23 June – 8 October

In one obvious sense there is no mystery about history – we know the outcome. In his history plays Shakespeare sets about showing how history works. It’s not a smooth road and particularly in Richard III it mocks the moral compass of society. Director, Gregory Doran has set his Richard in what we might call a neo-Elizabethan age. Designs by Stephen Brimson Lewis have more than an echo of Plantagenet sumptuary law about them and his spare set, dominated by a bleak and at times blood-washed cenotaph, place the scene in a post-war era with the constant looming symbol of pointless waste.

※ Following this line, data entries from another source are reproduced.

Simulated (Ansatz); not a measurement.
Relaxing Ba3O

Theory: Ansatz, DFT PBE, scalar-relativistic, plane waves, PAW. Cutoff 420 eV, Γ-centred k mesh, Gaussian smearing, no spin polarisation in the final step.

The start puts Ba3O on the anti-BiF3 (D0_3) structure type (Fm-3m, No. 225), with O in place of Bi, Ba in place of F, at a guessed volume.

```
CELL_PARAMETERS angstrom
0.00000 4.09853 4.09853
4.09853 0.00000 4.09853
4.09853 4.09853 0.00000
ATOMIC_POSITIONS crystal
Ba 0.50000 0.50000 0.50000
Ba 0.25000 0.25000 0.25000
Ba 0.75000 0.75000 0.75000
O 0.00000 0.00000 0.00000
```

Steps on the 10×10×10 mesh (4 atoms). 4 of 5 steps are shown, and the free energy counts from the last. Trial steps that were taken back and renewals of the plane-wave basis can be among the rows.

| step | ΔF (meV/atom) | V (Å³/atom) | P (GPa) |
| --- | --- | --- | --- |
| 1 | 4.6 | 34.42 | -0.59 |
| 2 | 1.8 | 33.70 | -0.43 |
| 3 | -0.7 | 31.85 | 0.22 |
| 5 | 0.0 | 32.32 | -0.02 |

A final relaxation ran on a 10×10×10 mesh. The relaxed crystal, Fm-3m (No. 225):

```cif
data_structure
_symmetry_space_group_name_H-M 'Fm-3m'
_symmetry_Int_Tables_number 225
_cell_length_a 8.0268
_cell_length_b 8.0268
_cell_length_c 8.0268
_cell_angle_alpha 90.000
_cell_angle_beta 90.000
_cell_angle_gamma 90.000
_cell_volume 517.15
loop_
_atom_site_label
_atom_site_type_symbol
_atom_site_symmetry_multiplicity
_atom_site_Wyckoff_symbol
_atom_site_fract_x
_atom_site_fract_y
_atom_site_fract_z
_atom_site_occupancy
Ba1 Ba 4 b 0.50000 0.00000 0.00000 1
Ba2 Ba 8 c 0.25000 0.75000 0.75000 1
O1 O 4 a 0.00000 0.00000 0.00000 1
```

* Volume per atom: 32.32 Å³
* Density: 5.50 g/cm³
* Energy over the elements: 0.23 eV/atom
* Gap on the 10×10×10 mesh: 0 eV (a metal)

This is an angry production; the whole world seems to be angry. Richard himself is angry at his physical condition, angry at the world and society that spurns him. Nevertheless he is a product of his age. Arthur Hughes’ Richard is an outsider, but the same chance of nature that has afflicted him with deformity also gives him a position in society whereby people must, reluctantly, give him the time of day. Never have the words ‘My gracious lord’ seemed so hollow, so out of place; this Richard is neither gracious nor lordly. Nonetheless his malignancy is borne of bitterness. His opening speech is his one opportunity to gain our sympathy and he plays the card well. To his list of his ills and grievances he might well have added ‘unloved’. So he’s going to cause a bit of mischief, but oh dear, it’s really not his fault at all. And yet so inured are we to the misdeeds and duplicity of power, so commonplace has it become at the beginning of the 21st century that we do indeed now find it comical, even when taken to its egregious extreme.

Lady Margaret (Minnie Gale) is bottled, raw, incandescent anger. Her bitter jeremiads against Richard and the house of York are delivered as physical convulsions of hate, gobbets of bile ejected from an age-deformed body.

Mr Hughes has found his feet as an actor come his accession to the throne, he is more comfortable in his own skin having achieved his ambition, but now the unravelling begins. We might recall the words of Epicurus, ‘Nothing is enough for the man to whom enough is too little’, as, strutting and petulant he succumbs to paranoia. He is like a man who has won the lottery and proceeds to murder, unnecessarily, anyone who might want a piece of the action. Finally, devoid of all pretence of decorum he scuttles about the stage like an increasingly desperate performer trying to keep the plates from tumbling from their precarious and increasingly eccentric gyrations. From this point it can only end badly.

Mr Doran’s post war world of luxury and excess with which he opens the play seem to invite a reckoning. The attempt to manipulate emotions prior to the forthcoming showdown using video messages place us in the contemporary world of mass manipulation and its inherent dangers.

We may no longer have monarchs wielding power, but the message of this production is oh so relevant.